The oil- and gas-bearing Upper Silurian (Niagaran) pinnacle reef trend that crosses northern Michigan directly underlies large areas of the Antrim Shale gas accumulation. Decker and others (1992) suggest that differential compaction over the 400- to 500-ft-thick, 3,000- to 3,500-ft-diameter pinnacle reefs (Gill, 1979) may have created some of the flexures and fractures in the Antrim Shale. However, given that the pinnacle reefs are 4,500 to 5,000 ft beneath the Antrim Shale, this hypothesis seems rather improbable.

Halite units in the Upper Silurian Salina Group have been differentially leached along several margins of the Michigan basin and areas having the greatest dissolution are commonly the sites of salt-collapse in overlying carbonate units (Mesolella and Weaver, 1975). In northern Michigan, the lowermost salt beds of the Salina Group pinch out northwestward against a carbonate-shelf margin that borders the shoreward limit of the pinnacle-reef tract. The 150- to 200-ft-thick lower salt bed (A-1 evaporite) occupies the inter-reef areas whereas a slightly younger 150- to 300-ft-thick salt bed (A-2 evaporite) occupies inter-reef areas of the pinnacle reef tract as well as forming a continuous seal over the entire reef tract (Gill, 1979). To date there have been no reports of Salina Group salt dissolution in the pinnacle-reef trend of northern Michigan.

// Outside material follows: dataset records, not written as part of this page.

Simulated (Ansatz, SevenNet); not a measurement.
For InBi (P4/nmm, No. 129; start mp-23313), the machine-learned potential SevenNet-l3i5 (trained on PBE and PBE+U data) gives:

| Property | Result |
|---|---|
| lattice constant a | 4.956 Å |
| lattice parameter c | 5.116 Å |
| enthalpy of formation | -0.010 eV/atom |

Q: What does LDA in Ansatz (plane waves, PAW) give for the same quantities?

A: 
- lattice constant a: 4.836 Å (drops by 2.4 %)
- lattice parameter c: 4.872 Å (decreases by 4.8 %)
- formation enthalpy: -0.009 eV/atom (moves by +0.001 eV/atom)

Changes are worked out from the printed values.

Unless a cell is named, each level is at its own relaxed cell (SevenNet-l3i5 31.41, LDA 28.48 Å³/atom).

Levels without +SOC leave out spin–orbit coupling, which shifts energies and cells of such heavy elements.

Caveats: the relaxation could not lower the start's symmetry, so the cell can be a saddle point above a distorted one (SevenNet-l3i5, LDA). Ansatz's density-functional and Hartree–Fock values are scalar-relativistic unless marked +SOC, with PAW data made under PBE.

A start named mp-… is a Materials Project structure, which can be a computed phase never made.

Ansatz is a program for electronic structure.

The Ellsworth Shale is a greenish gray shale that intertongues eastward with the upper member of the Antrim Shale (fig. 2). An isopach map by Fisher (1980) shows the Ellsworth Shale to be restricted to the west side of the Michigan basin and that its pinch-out edge trends northward through the Antrim Shale gas-producing trend in western Otsego County. Moreover, the thickest part of the Ellsworth Shale (greater than 900 ft ) is in adjoining Antrim County. Conceivably, fractures in the Antrim Shale may be concentrated along this facies change because of the contrast between the ductile Ellsworth Shale and the brittle Antrim Shale. This mechanism, however, cannot easily explain the well-fractured Antrim Shale east of Otsego County.